Designing and building scalable, cost-efficient, and extensible data processing systems is my passion and, luckily also my profession. It all started with creating analytics platforms on-premise with Hadoop, and since I joined South Gate Tech, I got the chance to transfer my expertise to the cloud. Consulting South Gate’s clients can be both challenging and rewarding. Every time you face new business problems and a new technical stack. So each challenge is unique. But this also gives you the chance to try out new technology, broaden your experience and once you solve the problem, it is really satisfying. Such is the case with the current South Gate’s client that I’m consulting — Tide.
A few months ago, I wrote an article about the architecture of the Analytics Platform that we had at Tide and its future (FinTech Startup Tide’s Analytics Platform Journey: Walking through the Past, Present, and Future). Back then, the platform's future was heavily reliant on the AWS stack and Redshift in specific. But shortly after the article was published, something great happened — we got the green light to migrate our data warehouse from Redshift to Snowflake.
In this article, I’ll revisit our journey migrating to Snowflake and cover the reasoning, the challenges, and the end result.
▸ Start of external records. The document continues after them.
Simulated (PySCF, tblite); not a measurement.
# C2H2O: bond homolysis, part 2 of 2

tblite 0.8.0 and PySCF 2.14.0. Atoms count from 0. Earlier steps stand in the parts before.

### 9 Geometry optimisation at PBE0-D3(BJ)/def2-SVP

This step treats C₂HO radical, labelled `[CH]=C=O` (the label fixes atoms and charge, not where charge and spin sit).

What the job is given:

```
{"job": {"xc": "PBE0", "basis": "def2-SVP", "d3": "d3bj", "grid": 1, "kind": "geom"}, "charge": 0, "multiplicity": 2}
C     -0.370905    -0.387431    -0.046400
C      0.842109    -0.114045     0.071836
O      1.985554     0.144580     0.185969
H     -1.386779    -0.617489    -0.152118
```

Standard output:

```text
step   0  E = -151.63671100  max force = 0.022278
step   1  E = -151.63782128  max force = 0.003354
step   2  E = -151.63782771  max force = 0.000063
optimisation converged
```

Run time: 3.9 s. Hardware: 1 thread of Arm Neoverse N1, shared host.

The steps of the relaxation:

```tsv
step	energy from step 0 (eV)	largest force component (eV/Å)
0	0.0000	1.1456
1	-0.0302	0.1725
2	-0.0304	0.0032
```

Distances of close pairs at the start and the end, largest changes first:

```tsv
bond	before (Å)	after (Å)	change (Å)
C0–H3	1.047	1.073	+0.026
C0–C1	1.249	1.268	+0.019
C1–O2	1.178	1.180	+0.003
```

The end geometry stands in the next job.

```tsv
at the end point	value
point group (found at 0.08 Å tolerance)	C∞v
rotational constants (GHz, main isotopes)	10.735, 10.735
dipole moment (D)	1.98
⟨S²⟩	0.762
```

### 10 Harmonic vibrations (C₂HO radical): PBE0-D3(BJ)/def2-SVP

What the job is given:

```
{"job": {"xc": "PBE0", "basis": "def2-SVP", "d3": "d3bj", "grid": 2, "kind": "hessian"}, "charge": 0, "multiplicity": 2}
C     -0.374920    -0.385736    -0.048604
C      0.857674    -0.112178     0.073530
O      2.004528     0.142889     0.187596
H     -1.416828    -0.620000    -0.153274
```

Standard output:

In short: scaling up and debugging Redshift was too much effort to be worth it.
The long story
We were running out of space on the Redshift cluster. So naturally we decided to scale up. Little did we know that scaling up meant increasing the number of nodes and the amount of space that would be reserved for each column of each table. And when you have a lot of small wide tables the reserved space really adds up. The end result: scaling up by 50% left us with less free space than we had initially. Fast forward one long weekend of cleaning up the cluster to be operational again and on Monday we had to deal with insufficient disk space on Redshift again.
When you are running out of free space you really start to notice the Redshift disk spills. A single poorly optimised query could eat up the remaining 25% of free space in no time. And when the used space is at 100% everything stops. The query spilling to disk can no longer complete and goes into limbo, no new queries can be started, the DMS tasks that we were using to transfer micro-services’ data to Redshift would crash with no option to be resumed afterwards. At the same time Slack lights up by colleagues asking why their reports won’t load and the satisfaction rating of the Analytics Platform drops significantly. Only a Redshift restart fixes this, followed by 5–6 hours of reloading the data in Redshift via DMS. These are 5–6 hours in which the reporting data is stale and several teams are anxiously waiting and asking “Is it ready?”
After we started considering the migration to Snowflake we scheduled a meeting with the Snowflake guys. Their offer — a solution to all of our problems.
Some of the more notable selling points were:
- Decoupling of storage and compute power. The cluster's size no longer restricted the storage, and in practice, the Snowflake storage space is pretty much limitless. So it was no longer possible to reach 100% space used and to crash and burn.
- Scaling up and down the compute resources in a matter of seconds with the push of a button. Going through all the trouble with the Redshift scale up, the Snowflake example showed us scaling done right.
- Isolation of queries in separate compute warehouses. Training a data model for hours was no longer going to take most of the resources leaving the analysts waiting for their reports.
In addition, there were some other nice features that we didn’t even know that we want:
- Very good support of semi-structured data. It was now possible to move our data lake from S3 to Snowflake and query it without overcomplicating the AWS Glue and Redshift Spectrum process.
- Automatic table optimisation under the hood. We no longer had to care whether we selected the correct dist and sort keys. This was done automatically by Snowflake with the option to have some customisations for really big tables using a cluster by key.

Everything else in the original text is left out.